ID:154168
 
Now that I've embarassed myself with easy math questions (well, easy for some of you at least), I figured I'd ask some more.

In our solar system, we have 9 planets (irrelevant fact, woohoo!). Mercury, the closest, is roughly 0.3 AUs from our star and is 600 degrees at its peak. Pluto is the furthest from our star, at roughly 40 AUs, and averages -350 degrees.

Now, the problem is that, how can you calculate the temperature of a planet (regardless of atmosphere) based on its distance from the star?

I'm lost on this, so if anyone can help...
Foomer wrote:
Now that I've embarassed myself with easy math questions (well, easy for some of you at least), I figured I'd ask some more.

In our solar system, we have 9 planets (irrelevant fact, woohoo!). Mercury, the closest, is roughly 0.3 AUs from our star and is 600 degrees at its peak. Pluto is the furthest from our star, at roughly 40 AUs, and averages -350 degrees.

Now, the problem is that, how can you calculate the temperature of a planet (regardless of atmosphere) based on its distance from the star?

I'm lost on this, so if anyone can help...

You can't calculate temperature directly, but you can calculate the amount of light/radiation received:

k/d2
k is a constant
d is the distance from the star in AUs

Now, a certain percentage of this will be reflected: This is the planet's albedo. What isn't reflected is absorbed by the planet, and that depends on its composition.

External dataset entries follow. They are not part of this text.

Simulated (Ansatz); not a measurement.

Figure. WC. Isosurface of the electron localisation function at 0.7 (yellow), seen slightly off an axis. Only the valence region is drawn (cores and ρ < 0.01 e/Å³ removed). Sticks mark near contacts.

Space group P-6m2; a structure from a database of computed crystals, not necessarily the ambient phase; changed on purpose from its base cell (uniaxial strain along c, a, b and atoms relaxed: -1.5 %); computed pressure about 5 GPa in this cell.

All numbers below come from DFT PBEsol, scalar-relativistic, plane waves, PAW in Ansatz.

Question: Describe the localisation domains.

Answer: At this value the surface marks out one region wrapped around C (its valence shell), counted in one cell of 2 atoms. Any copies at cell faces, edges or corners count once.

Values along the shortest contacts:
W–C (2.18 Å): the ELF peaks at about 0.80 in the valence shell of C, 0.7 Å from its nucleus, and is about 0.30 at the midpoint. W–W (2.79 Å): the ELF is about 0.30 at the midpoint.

Another factor is temperature variation. This depends on the rotational speed of the planet (the slower it rotates, the more time it spends in sunlight or shadow at a stetch) and on its atmosphere. Generally speaking, I think more atmosphere would cause more stability in temperature. (Venus has a thick atmosphere, but not much temperature stability because it only completes a full rotation every 9 months.)

Lummox JR